The hot and sunny weather means temperatures in the greenhouse have soared to 100°F+ which encourages spider mite to flourish. Keep misting with water in between times to help discourage them, and it's good for plants too.
Here's a couple of photos showing spidermite attacking leaves in this very hot weather - watch for the presence of webs in the valley of leaves.
Using Trounce RTU (Ready To Use) Spray on some indoor plants (Black Eye Susan) also seems to have stopped the spidermite, but at a penalty with the flowers themselves being damaged. The plant seems to be flourishing and flowering happily again though, so the motto is to be prepared for some short term foliage and flower damage on delicate plants, and preferably test on a small area of plant first if you can.

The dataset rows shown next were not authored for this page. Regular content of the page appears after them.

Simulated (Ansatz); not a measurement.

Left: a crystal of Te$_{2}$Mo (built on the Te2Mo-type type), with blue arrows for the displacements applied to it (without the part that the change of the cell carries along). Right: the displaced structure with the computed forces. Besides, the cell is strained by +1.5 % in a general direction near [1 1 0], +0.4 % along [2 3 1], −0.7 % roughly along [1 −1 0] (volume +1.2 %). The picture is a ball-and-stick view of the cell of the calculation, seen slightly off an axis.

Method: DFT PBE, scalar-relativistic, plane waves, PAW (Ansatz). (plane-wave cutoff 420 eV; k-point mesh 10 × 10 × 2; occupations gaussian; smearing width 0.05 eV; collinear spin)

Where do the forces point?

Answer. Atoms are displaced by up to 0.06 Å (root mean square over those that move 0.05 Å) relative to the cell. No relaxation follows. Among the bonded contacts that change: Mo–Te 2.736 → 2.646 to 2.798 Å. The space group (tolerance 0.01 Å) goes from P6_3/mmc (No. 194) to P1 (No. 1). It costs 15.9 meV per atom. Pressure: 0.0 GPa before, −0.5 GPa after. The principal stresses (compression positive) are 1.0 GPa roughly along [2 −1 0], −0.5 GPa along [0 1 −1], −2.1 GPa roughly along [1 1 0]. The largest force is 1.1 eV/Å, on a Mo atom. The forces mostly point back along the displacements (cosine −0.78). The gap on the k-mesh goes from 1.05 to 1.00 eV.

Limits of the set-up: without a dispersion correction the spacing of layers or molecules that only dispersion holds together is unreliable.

I'll post more as it happens.
A week later, there is no sign of spider mite on the sprayed/ infested areas but it has appeared elsewhere on the crops (tell-tale yellowing of leaves). The spider mite travel along the horizontal stalks and spread to other plants, so it's time for another dousing with more Trounce in a pump-up sprayer. I mixed another two litres (= 100 mls of Trounce, 50mls per litre).
So far I've used four litres so obviously the RTU trigger spray wouldn't have been economically viable. They say four treatments maximum per food crop, and I'm hoping that this second treatment will keep the problem under control until harvest time.
A month later, after two applications of Trounce the spider mite have been killed off at the point of contact, but spider mite managed to spread to other cucumber plants -- looking closely, I could see the little pests running up and along the horizontal stalks and support wires and they were busily populating my cucumber crop further 'upstream'.
The first signs - mottled leaves - started to appear on fresh foliage growth so it's necessary to spray again - my third application and hopefully nip the latest invasion in the bud. I'm allowed maybe one more spray with the pressure sprayer after that (= four, maximum) before harvest time. Spdier mite also spread to some small rose bushes in pots in the same greenhouse. I used the trigger-spray RTU Trounce on those, with good effect.
Overall, I'm only slightly disappointed with the performance of Trounce but, as they state, it does give 'useful control' of spider mite. Being a contact-only pesticide, it's inevitable that it cannot wipe out the pest entirely (unlike a fumigant/ systemic product), but this is true for all such pesticides. The keyword is 'vigilance' and you should move fast as soon as the first signs of spider mite are detected. Trounce seems to be better than most products I have tried though.
This is an ongoing battle and I guess I'll have to gut the greenhouse after harvesting, maybe using Jeyes Fluid, to rid it of pests entirely!